Equality of Borel Measures on Open Sets – General Topology and Measure Theory

general-topologymeasure-theory

Let $X$ be a topological space and let $\mathcal{B}(X)$ be its Borel $\sigma$-algebra. That is, $\mathcal{B}(X)$ is the smallest $\sigma$-algebra on $X$ containing all the open sets. Let $\mu, \eta : \mathcal{B}(X) \to [0,\infty]$ be two Borel measures.

Question: If $\mu(U) = \eta(U)$ for all open sets $U \subset X$, does it necessarily follow that $\mu = \eta$?

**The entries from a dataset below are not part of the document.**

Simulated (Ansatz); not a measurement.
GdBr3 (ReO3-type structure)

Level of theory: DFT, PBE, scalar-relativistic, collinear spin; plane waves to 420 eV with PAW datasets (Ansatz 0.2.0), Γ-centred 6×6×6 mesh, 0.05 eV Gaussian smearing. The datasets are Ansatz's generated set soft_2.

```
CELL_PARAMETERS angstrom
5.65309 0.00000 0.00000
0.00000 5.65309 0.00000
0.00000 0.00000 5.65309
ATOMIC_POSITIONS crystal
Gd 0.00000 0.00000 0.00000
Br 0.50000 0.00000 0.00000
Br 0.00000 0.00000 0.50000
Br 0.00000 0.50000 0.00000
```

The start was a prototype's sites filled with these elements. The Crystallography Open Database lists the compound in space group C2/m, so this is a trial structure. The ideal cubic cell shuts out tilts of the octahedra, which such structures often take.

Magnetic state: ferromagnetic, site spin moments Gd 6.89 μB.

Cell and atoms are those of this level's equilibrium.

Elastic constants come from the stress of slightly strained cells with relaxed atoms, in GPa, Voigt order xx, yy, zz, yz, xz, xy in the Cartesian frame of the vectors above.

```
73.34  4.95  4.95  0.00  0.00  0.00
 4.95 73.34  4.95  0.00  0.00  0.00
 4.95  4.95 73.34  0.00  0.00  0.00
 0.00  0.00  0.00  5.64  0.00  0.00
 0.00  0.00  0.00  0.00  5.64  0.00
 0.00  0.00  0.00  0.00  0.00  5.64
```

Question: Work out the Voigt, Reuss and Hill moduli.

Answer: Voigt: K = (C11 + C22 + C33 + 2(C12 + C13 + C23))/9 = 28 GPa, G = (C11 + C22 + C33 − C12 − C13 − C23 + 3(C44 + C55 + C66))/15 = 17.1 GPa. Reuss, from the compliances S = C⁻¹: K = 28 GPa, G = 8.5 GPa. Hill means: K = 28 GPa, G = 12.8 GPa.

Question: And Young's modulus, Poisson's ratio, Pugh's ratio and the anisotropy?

I suspect that the answer is "no". Obviously it would suffice to prove

$\{ S : \mu(S)=\eta(S)\}$ is a $\sigma$-algebra,

but I don't see why this should hold. In general, the sets where two measures agree does not seem to be a $\sigma$-algebra. For example, consider two trivial measures on $2^X$, one which assigns zero measure to all sets, one which assigns infinite measure to all nonempty sets. They agree only on the empty set which is not a $\sigma$-algebra.

Best Answer

Your guess is correct : the answer is "No" in general;

For example, let $\mu_1$ be the counting measure on $\mathbb R$, and let $\mu_2$ be the measure defined by $\mu_2(\emptyset)=0$ and $\mu_2(A)=\infty$ if $A\neq\emptyset$.

On the other hand, if the space $X$ is the union of an increasing sequence of open sets on which the two measures are finite, the the answer is "Yes". This follows from the monotone class theorem.